MDMA, Cocaine Sales Help Dark Net Drug Sites Make Over $100 Million Annually, Without Shuttered Silk Road
Combined revenue from the most popular dark Net sites, the online black market, exceeds $100 million every year. That’s according to researchers who found that, even after the founder of the Silk Road market was sentenced to life in prison, narcotic customers are investing more than ever into underground drug dens.
Nicolas Cristin and Kyle Soska, researchers at Carnegie Mellon University, used automated software to track the visible pages of 35 dark Net markets. They compared the number of listed products with the number of product reviews, which are often required on drug sites and assumed to represent a single purchase order. Even before it was presented at the Usenix Security Symposium Wednesday, their report, “Measuring the Longitudinal Evolution of the Online Anonymous Marketplace Ecosystem” was the most complete picture of dark Net drug sales yet released.
The dark Net is made up of a few dozen criminal websites that exist in the much wider deep Web, defined as the vast online world that’s inaccessible with a traditional engine. Instead, users trying to access deep Web sites -- anything from an anarchist book club to a rape counseling forum to the dark Net drug sites -- must download the free, heavily encrypted anonymity browser known as Tor.
Silk Road, the best known of these drug sites, was shut down in 2013 and its founder Ross Ulbricht sentenced earlier this year to spend the rest of his life in prison. The judge who sentenced Ulbricht told the 31-year-old Texas native that, as the proprietor of an unprecedented business model, Ulbricht would need to “pay the price for that.”

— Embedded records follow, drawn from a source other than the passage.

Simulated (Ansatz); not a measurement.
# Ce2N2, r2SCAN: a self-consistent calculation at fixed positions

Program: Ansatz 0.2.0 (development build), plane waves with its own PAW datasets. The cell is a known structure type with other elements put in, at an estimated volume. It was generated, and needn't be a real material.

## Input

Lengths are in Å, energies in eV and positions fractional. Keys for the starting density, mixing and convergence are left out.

But other dark Net drug dealers show no sign of shutting down their markets, if the CMU study is any indication.
“The market is relatively stable, with sales between $300,000 and $500,000 a day,” Christin told Wired, adding that growth has exploded since the Silk Road brought in $22 million three years ago. “It’s not huge, but it’s not negligible, and it’s a lot bigger than we had reported in 2012.”
Marijuana and MDMA, the psychoactive component in ecstasy and molly, each make up about 25 percent of the sales on the dark Net. Cocaine and other stimulants make up another 25 percent at any given time, while heroin and opioid sales stand at 10 percent. Sales of prescription drugs (Viagra, OxyContin and others) are steadily on the rise.
The second major finding: 70 percent of the dark Net drug markets examined never sold more than $1,000 in substances. Only 2 percent sold more than $100,000, meaning headline makers like the Silk Road and Agora are still outliers, while the vast majority of drug sales were competing with street dealers.
It’s also clear that the threats to the dark Net markets -- police investigations, sudden site disappearances and the exit scams that occur when operators make off with users’ bitcoin wallets -- actually aren’t that much of a threat at all. Take Operation Onymous, the police investigation that took down the Silk Road 2.0 and other smaller markets, as an example.
“These are all events that generated substantial doubts in both vendors and consumers regarding the safety and security of operating on these marketplaces,” the researchers wrote before explaining that activity returned to normal levels within weeks of each major event. “It’s not clear that takedowns will be effective; at least we have found no evidence they were.”